- Name: SEDOV
- Class: A
- Nationality: Russia
- Year built: 1920
- Home port: Murmansk, Russia
- Rig: Barque 4
- Height: 58.00 m
- Length of hull: 108.70 m
- Entered by: Adventure Sailing GmbH
- Number of trainees: 140
- Number of permanent crew: 70
The four masted sail training barque of the University of Murmansk, Sedov, is the vessel on which the young cadets of the university train to become officers, mechanics and radio specialists.
Sedov can accommodate up to 320 people on board among which 75 are crew members, 100 to 120 cadets and in some years, as many as 45 trainees of any nationality to discover life aboard a tall ship. This training takes place during a journey of 3 to 4 months along European coasts and will take advantage of cultural and economic exchanges with the ports.

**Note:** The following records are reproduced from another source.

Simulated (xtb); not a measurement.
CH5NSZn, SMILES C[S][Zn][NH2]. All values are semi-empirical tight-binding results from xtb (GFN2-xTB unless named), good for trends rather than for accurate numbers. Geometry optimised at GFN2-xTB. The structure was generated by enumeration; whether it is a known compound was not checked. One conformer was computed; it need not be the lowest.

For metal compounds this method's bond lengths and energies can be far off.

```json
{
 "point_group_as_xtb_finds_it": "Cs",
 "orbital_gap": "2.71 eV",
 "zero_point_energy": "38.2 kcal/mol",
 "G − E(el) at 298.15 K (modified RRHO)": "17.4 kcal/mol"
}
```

Launched in Kiel in 1921 at the shipbuilding yard Krupp, Sedov (then named Magdalene Vinnen) with an auxiliary diesel engine with some 128hp, was exclusively dedicated to the transport of goods and the crew were already partially made up of cadets.
In 1936, Magdalene Vinnen was sold to Norddeutscher Lloyd, Bremen and was renamed Kommodore Johnsen. She carried out numerous circumnavigations, transporting some wheat, some coal and some cereals.
The Second World War put an end to these journeys as an ocean-going vessel, but she continued to train cadets in the Baltic where her journeys lasted from 5 to 6 weeks. During this time of scarcity of fuel, she would sail only. She came under Russian state ownership after the surrender of Germany.
The four masted barque was then renamed “Sedov” after the polar explorer Georgij Sedov who died during an investigation in the Arctic in 1914. Sedov navigated as an oceanographical vessel until 1966, she was then put in reserve to Kronstadt and she reappeared in the 1970’s.
Between the 1970’s and 1981 various works were carried out which cost in the region of 1 million roubles. She left the shipyard in 1981 and, with Riga as the port of registry, she embarked henceforth cadets from schools of navigation of Kalingrad and Murmansk.
The fall of the Wall in 1989 and the Proclamation of Independence of Latvia in 1991 influenced the fate of Sedov. Living in the lap of Russia, she left Riga for Murmansk, her new port of registry, and fell henceforth to the school of the navy of the city which assured her management and maintenance.
As a sail training vessel, Sedov allows the forming of 110 to 120 cadets all from the universities of Murmansk, St Petersburg and Arhangelsk. She participates regularly in the big maritime international events as a privileged host and has been a regular participant in the Tall Ships’ Races.